A moral disaster for the west

Weak-willed, like Britain after World War II, the U.S. has enacted a shameful flight from Afghanistan

At the momentous fall of Kabul, Aisha Khurram, a young Afghan woman, had tweeted, “Dear world:/ Does your heart not ache?/ Does your blood not move?/ To see the displaced/ To see the agonizing pain my people face. How do you react to the number of people being killed and displaced in Afghanistan without feeling at least some level of panic?” It would be a reasonable surmise that U.S. President Joe Biden’s heart does not ache for the people of Afghanistan. After all, once you have decided to have blood on your hands, you are no longer moved by human suffering. The President may have been acting out his presumed destiny, for buried deep in the psyche of the west is the conviction of the otherness of the east, whose people count for less than their own. After all, the Democrat Biden was only taking forward the intent expressed by the Republican Donald Trump at election time that he would bring the troops back.

A perfidious act

The American historian Stanley Wolpert has provided a useful foil to much of the academic history writing on India from Britain, characterising the U.K.’s departure from India in 1947 as ‘Shameful Flight’. In the British official records, this event is presented as ‘the transfer of power’, eliding the partition of a subcontinent on religious lines and the horrific butchery that had followed. It is not just that this may be seen as an ungrateful act after Britain had gained immeasurably from the possession of India. The commodity and financial flows that were extracted from India had started with the East India Company but continued unabated after its rule was replaced by the British Crown once India’s First War of Independence showed up the usurper’s shaky hold on the country.

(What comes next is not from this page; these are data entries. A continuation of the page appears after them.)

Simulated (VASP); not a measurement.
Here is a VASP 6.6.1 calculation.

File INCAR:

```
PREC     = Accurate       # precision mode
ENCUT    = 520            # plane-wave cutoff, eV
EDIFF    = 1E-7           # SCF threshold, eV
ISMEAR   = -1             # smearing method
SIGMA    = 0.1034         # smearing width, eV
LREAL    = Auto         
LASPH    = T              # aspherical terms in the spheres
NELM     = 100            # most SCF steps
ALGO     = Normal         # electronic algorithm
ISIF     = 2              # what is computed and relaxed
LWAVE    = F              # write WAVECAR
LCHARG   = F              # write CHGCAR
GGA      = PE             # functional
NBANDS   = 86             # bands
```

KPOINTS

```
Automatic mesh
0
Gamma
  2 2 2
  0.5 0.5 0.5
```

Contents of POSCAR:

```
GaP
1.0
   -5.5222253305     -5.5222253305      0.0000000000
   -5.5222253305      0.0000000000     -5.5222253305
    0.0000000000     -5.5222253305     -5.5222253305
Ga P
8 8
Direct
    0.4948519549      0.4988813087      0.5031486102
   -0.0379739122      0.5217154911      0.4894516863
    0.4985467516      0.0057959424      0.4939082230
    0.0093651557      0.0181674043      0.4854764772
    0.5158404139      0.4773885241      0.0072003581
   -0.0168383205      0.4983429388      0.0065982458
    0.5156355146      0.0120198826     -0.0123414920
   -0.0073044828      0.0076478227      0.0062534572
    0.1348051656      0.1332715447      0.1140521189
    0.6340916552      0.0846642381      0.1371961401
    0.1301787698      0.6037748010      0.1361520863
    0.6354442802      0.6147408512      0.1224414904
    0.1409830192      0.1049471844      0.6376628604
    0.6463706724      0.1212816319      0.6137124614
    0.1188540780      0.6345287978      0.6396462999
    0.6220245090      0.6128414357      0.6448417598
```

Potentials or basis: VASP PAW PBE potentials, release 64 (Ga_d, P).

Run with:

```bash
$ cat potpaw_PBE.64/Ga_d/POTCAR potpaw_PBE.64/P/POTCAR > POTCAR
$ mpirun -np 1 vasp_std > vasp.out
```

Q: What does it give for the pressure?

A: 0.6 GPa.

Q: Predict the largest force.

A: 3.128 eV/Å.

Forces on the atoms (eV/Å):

The rise of the U.S.’s economy, and thus political power, is not independent of this. The slave economy of the New World had thrived on the Industrial Revolution in England by supplying it the cotton that it devoured, and the latter had gained from a vast captive market in India, which India could not protect due to its dependent status, even as western powers protected theirs. All the while, the narrative was propagated that the British were in India to provide good governance, as if the record of Ashoka Maurya and subsequent native princes was inadequate.

Americans in Afghanistan

After the Second World War, Britain’s mantle was taken over by the Americans. Ostensibly to checkmate a communism that suppresses human rights they preferred a Pakistan ruled by dictators over a democratic India, mercilessly bombed first Vietnam and then Cambodia, and effortlessly switched their allegiance from Taiwan to their one-time foe Mao Zedong. In their unflinching support to their ally Pakistan, they even sent the Seventh Fleet to intimidate an India that had gone to war in Bangladesh following a genocide unleased by Pakistani generals. In pursuit of this strategy they finally reached Afghanistan which had been overrun by the Soviets. The Americans funded the mujahideen, the forerunners of the present-day Taliban. Then 9/11 happened, and the hunt for Osama bin Laden began. Believing him to be hiding in Afghanistan, they first bombarded and then invaded it, only to find him ensconced in Pakistan. The Americans now found themselves in the wrong country, but remained there for 20 years. It is not clear what they did during this time but building a strong democratic state that could secure human rights was not one of them. Weak-willed, like the British after the Second World War, the Americans have re-enacted a shameful flight, leaving millions to face the Taliban, known for their misogyny, visceral hatred of democracy and intolerance towards anyone who dares question their interpretation of Islam. This is a moral disaster for the west, that has for the past 200 years projected itself as the pre-eminent defender of liberty and egalitarianism, the bedrock of democracy. In world politics, India is on her own now, and has no option but to be the sole defender of human rights. Will we rise to the challenge?